Sunday, June 7, 2009

Secured loans Vs. Unsecured loans

By Rhonda Brown

One of the important characteristics of human beings is their survival instinct. We face many problems day in and day out, but we have the ability to see opportunities in these problems. Problems and opportunities are two sides of the same coin. When there is an imbalance between our earnings and expenses, one of the options available to us is to go in for loans.

It is not always the people who have financial problems who go in for loans. People who want to expand their dwellings, or who want to live a sensational and adventurous life by traveling far and wide, and even those who just want to consolidate their liabilities, all look for loans.

There are two types of loans. One is secured and the other - unsecured. In a secured loan, the borrower is expected to give an asset as a collateral for the loan. The asset may be a home, a car, stocks or any other high-value item. If there is a failure in repayment of the loan, the lender has the right to sell the asset and that's how they will recover their dues.

Advantages of a secured loan are that the money lent is usually more than in the case of an unsecured loan. Also, the repayment period is longer. The lender also feels safe as the loan has the back-up of an asset. Therefore the interest rates are also comparatively cheaper. Even if the borrower has a weak credit history, a secured loan may be considered since it has the back-up of an asset.

In the case of an unsecured loan, the lender does not insist on any asset to back up the loan. He or she considers the track-record of the borrower and assess his credit-worthiness. Based on this assessment, the amount of the loan and the rates of interest are determined. But the lender will always have a recovery plan to recover the loan in case of default by the borrower. This recovery plan could be asking for a guarantor to sign the required documents to the effect that in case of defaults by the borrower, the guarantor is liable to repay the loan. In the case of an unsecured loan - the amount lent is also much less than in the case of a secured loan, and the repayment period will also be shorter.
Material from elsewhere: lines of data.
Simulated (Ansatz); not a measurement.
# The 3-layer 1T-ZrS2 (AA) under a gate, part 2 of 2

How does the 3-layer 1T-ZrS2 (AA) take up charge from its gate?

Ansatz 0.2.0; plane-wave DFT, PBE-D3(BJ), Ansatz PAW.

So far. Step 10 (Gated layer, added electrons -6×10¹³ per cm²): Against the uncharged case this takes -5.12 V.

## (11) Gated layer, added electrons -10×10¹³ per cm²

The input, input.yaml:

The borrower need not possess any asset for taking the loan in the case of an unsecured loan. Hence there is no fear of losing any asset in case he or she fails to repay, though they may face a civil suit for this failure. They can plan their income and expenses in such a manner so that they pay back the loan smoothly because of the short duration of repayment in the case of an unsecured loan.

Starting a business or business expansion may also be a reason for a person to borrow. But borrowers should keep in mind that raising a loan should only be for a temporary period. They should not become habitual borrowers because it become a vicious circle if they get entangled in borrowing.

Usually lenders are very strict and they will be obstinate in insisting on timely repayments. Hence, one should think of loans only as the last alternative. If such a situation arises, there should be concrete plans for repaying the loan on time.